Succeeding in the World of Indirect Spend

In procurement, there is a difference between direct and indirect spend, and the best organizations know it


Some procurement executives believe that “spend is spend” regardless of whether it consists of direct materials or indirect spend. In reality, the indirect procurement of services is a different universe compared to the direct side. The organizational culture and landscape on the indirect side has many nuances that do not exist on the direct side. The procurement executive will therefore need to traverse the waters of indirect spend with unique strategies to ensure success.

Common characteristics of indirect procurement

The first step for any change agent is to identify the key internal stakeholders and map out the distinctive terrain of indirect spend at that specific organization. There are some common characteristics within indirect procurement that tend to be present in most companies or organizations.

The indirect spend has often been historically decentralized and often quite siloed throughout the organization. For example, on consulting spend stakeholders often believe that their consultant is the only one who has the content knowledge in their area of expertise. The same consulting company may have multiple contracts with the same company, but a dispersed approach often leaves stakeholders unaware of the ability to aggregate spend. IT services is another example of an arena with a dispersed spend. Different segments of the same company may have their own IT services to address their specific needs.

Many internal stakeholders have been accustomed to calling the shots, which often includes the selection of vendors and terms of those agreements. They are often are reluctant to turn over that autonomy. A new strategy whereby there is centralization or aggregation often leaves the internal stakeholders fearful that they will be left with poor choices, unmet needs and ineffective vendors.

Since each internal stakeholder may have their vendor of choice, the organization is often left with a large array of vendors and a challenging task of vendor consolidation.

For a cell phone manufacturer, it can be clear that you can only have one or two glass manufacturers for the touch screen. On the indirect side, internal stakeholders often don’t see the need to reduce or streamline the number of vendors.
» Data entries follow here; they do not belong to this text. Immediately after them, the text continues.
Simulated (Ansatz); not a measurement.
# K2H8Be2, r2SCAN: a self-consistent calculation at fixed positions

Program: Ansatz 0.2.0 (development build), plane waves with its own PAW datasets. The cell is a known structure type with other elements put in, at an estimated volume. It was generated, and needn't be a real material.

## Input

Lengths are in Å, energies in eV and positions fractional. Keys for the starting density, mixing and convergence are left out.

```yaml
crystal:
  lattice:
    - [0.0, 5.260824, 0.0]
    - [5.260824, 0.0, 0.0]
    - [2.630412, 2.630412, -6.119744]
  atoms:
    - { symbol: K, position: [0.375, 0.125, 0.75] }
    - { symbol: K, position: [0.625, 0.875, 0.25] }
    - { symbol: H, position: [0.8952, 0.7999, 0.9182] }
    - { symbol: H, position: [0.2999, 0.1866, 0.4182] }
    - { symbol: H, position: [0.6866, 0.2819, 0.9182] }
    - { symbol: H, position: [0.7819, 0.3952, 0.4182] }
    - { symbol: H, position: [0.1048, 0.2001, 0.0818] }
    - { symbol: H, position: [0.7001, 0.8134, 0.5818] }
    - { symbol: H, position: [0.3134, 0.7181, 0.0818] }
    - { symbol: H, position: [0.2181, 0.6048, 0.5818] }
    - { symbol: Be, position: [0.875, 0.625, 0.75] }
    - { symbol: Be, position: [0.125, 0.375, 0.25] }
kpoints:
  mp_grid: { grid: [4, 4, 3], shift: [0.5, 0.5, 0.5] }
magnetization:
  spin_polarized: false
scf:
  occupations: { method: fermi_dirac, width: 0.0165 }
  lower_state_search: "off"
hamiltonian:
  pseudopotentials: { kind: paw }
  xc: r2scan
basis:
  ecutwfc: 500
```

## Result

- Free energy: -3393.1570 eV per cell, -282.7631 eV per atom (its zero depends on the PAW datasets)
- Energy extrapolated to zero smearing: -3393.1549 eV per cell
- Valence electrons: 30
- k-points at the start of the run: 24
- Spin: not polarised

Vendors often have a vested interested in keeping the spend dispersed across an organization. A dispersed spend can keep the price inflated at a high level. In many cases a vendor may never have reduced their pricing, because none of the internal customers have made a request for more competitive pricing.

Choosing a strategy

Once a procurement executive has a clear sightline to the indirect spend at their organization, he or she will need to use innovative strategies to aggregate it and ultimately achieve significant savings.

Mandates on using procurement contracts or blanket agreements rarely work. Creating a mandate usually creates a dynamic whereby the procurement executive becomes a Don Quixote fighting futile battles with poor results. There are common approaches that a manager needs to use to achieve cost savings regardless of the variations that may exist within their specific company.